Lstm input size, hidden size and sequence lenght

I have a sequence of [Bacth=2, SeqLenght=128, InputFeatures=4]
I was reading about LSTM, but I am confuse.
According the documentation , there are two main parameters :

  • input_size – The number of expected features in the input x
  • hidden_size – The number of features in the hidden state h

Given and input, the LSTM outputs a vector h_n containing the final hidden state for each element in the sequence, however this size is [1, Batch, hidden_size], then I expect something like [SeqLength, Batch, hidden_size],

Also I noticed that LSTM does not matter the SeqLenght, so someone can me explain me how LSTM resolve the variable length?

LSTM can be thought as a data fusion, because the input features are reduced to hidden_size vector?

I am sorry, perhaps I am misunderstanding, but I like to know in detail how LSTM is working in order to use it properly.


I am currently developing a model using LSTM. For a good understanding of how it works in detail, I advise you to see this page.

If any doubts persists feel free to contact me or here in the forum to clarify any doubt.

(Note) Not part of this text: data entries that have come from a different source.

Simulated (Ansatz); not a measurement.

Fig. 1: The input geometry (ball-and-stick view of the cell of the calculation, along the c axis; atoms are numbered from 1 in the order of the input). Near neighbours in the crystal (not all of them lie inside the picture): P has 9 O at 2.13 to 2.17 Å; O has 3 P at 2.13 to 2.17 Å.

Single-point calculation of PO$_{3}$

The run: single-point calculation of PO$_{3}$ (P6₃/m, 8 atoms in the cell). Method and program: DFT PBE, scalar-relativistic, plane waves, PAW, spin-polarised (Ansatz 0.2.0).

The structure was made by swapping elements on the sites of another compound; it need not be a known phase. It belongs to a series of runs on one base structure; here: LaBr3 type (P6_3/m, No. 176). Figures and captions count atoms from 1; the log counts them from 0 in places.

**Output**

Hi, Andre, I read the referred post.

First, the plots is unclear, which operation is performed between the input data x_t and the previous hidden state ? Addition?, dot product?

Second, the author claims:

This property enables LSTMs to process entire sequences of data (e.g. time series) without treating each point in the sequence independently, but rather, retaining useful information about previous data in the sequence to help with the processing of new data points…

According to it if I have a sequence vector of 128 points, x_i = [x_i,1, …, x_i,128], it is processed as a whole (“process entire sequences… without treating each point independently”), is it correct?

I read many papers that say that LSTM is able learn temporal features, i imagine that it really pass around each points in the sequence.

Another doubt is, what is the meaning the “previous data in the sequence”. Does it refer to other sequences?, for instance I have a dataset of x_i samples, i, 1…N, where each sample x_i contains a sequence of 128 samples.

In my test, I change the dimension of x_i, to 256, and LSTM seems invariant to time length, but I dont figure out how each sequence is being processed,

In addition, the classic example of Pytorch of LSTM has zero initial hidden state and cell state (h0, c0) in the forward method, so it seems that the LSTM internally traverse across individual sample point of the given sequence.

You are supposed to get something like that. Using your original example:

Let’s try a short code snippet:

import torch
from torch import nn

batch_size = 2
sequence_length = 128
input_features = 4
output_features = 16

# produce random data
x = torch.randn(batch_size, sequence_length, input_features)
# torch.Size([2, 128, 4])

lstm_layer = nn.LSTM(

expected_output_shape = (batch_size, sequence_length, output_features)

x_out, _ = lstm_layer(x)

print(x_out.shape == expected_output_shape)
# True

# torch.Size([2, 128, 16])

If your data is in the form (batch, sequence, features) you have to create the LSTM with the batch_first=True argument (it is False by default). Otherwise, you have to pass your data to the LSTM in the form (sequence, batch, features) instead, and you will similarly get your output as sequence, batch, features_out).

This article would be a good read for you. Look at the following image, of an “unrolled” LSTM:

In the left, we see that there is a “loop” connecting the LSTM A to itself. This is explained in the right side, and I will try to break it down to very simple steps:

  • Your input, X, is a sequence of length T. (Let us consider batch = 1 for simplicity.) This means the sequence X is composed of [x_0, x_1, ... , x_t]
  • x_0 is first passed to the LSTM cell
    • You can consider x_0 (and any x_i) to have the size (1, 1, input_features). It is just a single item inside the sequence, and our batch is 1.
  • From x_0, the corresponding output h_0 is computed
    • h_0 will have the size (1, 1, output_features)
  • The cell state of A is updated. Some old information has been retained, some old information has been forgotten, and some new information has been gained.
  • Now, x_1 is passed to A. Similarly, h_1 is computed, and A is again updated
  • This process will occur T times. Each time, an item in the sequence will pass through A, and A’s cell state will be updated
  • Thus, for X = [x_0, x_1, ... , x_t], you will get the output [h_0, h_1, ... , h_t]

So naturally, LSTMs are invariant to sequence_length or the time dimension. Whatever length of sequence you give, the output will also have the same sequence length. For more reading, continue here.

1 Like

@ID56, First, I am grateful with you. Your code works fine and clarifies the both input and output of Pytorch LSTM.

Now I am understand about the invariant property. I draw a plot for:

output_features= 16

please feel free to correct me if I am still wrong.

Thank you for your time and shared links.


Yes it looks great! But I would put the (1, 1, input_features) vectors below A, because they may be a bit confusing otherwise. Maybe this would illustrate it better:

I’m drawing for a smaller hidden_size=6, so that it is easier to show the result.

This last picture is great for better understanding. Thank you.